AMY GOODMAN: It still took a few years before Hawaii was ultimately annexed.
STEPHEN KINZER: It's a very interesting story. Immediately after the revolution, the revolutionaries went back to Washington and, sure enough, President Harrison, as he promised, submitted to the U.S. Congress a law to bring Hawaii into the U.S., but there was a great resistance to this when it was understood how the coup was organized and on whose behalf it was organized, so the Congress did not immediately approve the annexation of Hawaii.
And right at that time, the presidency changed. The Republican, Benjamin Harrison, was out of office, and the new president, a Democrat, Grover Cleveland, came in. He was against annexation. He was an anti-imperialist. He withdrew the treaty. And that meant that Hawaii had to become an independent country for a few years, until the next Republican president came into office, McKinley. And then, at the height of the Spanish-American War, when the U.S. was taking the Philippines, Hawaii was presented to the U.S. as a vital midway station between California and the Philippines. And it was at that time, five years after the revolution, that Hawaii was actually brought into the United States.

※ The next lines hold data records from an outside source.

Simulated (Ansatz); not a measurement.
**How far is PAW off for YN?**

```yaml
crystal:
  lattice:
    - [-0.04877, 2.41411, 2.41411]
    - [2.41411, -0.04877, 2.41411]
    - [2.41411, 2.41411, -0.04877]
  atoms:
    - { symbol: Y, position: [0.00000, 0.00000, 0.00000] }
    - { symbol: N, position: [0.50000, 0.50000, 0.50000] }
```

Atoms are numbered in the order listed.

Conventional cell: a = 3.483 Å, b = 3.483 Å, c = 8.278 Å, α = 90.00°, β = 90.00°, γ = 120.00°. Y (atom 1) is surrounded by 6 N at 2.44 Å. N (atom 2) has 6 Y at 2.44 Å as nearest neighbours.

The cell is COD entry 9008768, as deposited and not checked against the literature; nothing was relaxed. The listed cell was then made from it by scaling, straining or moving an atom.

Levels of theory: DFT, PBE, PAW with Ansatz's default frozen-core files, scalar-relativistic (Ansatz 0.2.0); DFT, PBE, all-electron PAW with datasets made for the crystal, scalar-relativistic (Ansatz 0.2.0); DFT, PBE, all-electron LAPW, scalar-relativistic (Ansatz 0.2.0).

I was feeling pretty good about myself while they were discussing that because I'd just found about it recently. But then I saw something online and thought I really should note it.

This is from Friday and it's by Chris Newmarker, of the Associated Press, the article's entitled
"Native Hawaiians Honor Grover Cleveland:"

When it comes to Grover Cleveland, many Americans, even residents of his home state of New Jersey, have trouble recalling anything about him except that he is the only president ever to serve non-consecutive terms.
But 5,000 miles away, Native Hawaiians credit Cleveland with sticking up for their rights and sovereignty in the 1890s, when sugar plantation owners overthrew their queen and asked for annexation by the United States.
So it was on Thursday that three Native Hawaiians landed at New York's LaGuardia Airport, carrying about 20 leis, and found themselves getting lost on New Jersey roads as they searched for Cleveland's birthplace in Caldwell and the town's First Presbyterian Church, where his father was a pastor.
The Hawaiians are in New Jersey this weekend to pay their respects to Cleveland in Caldwell and at his grave site in Princeton.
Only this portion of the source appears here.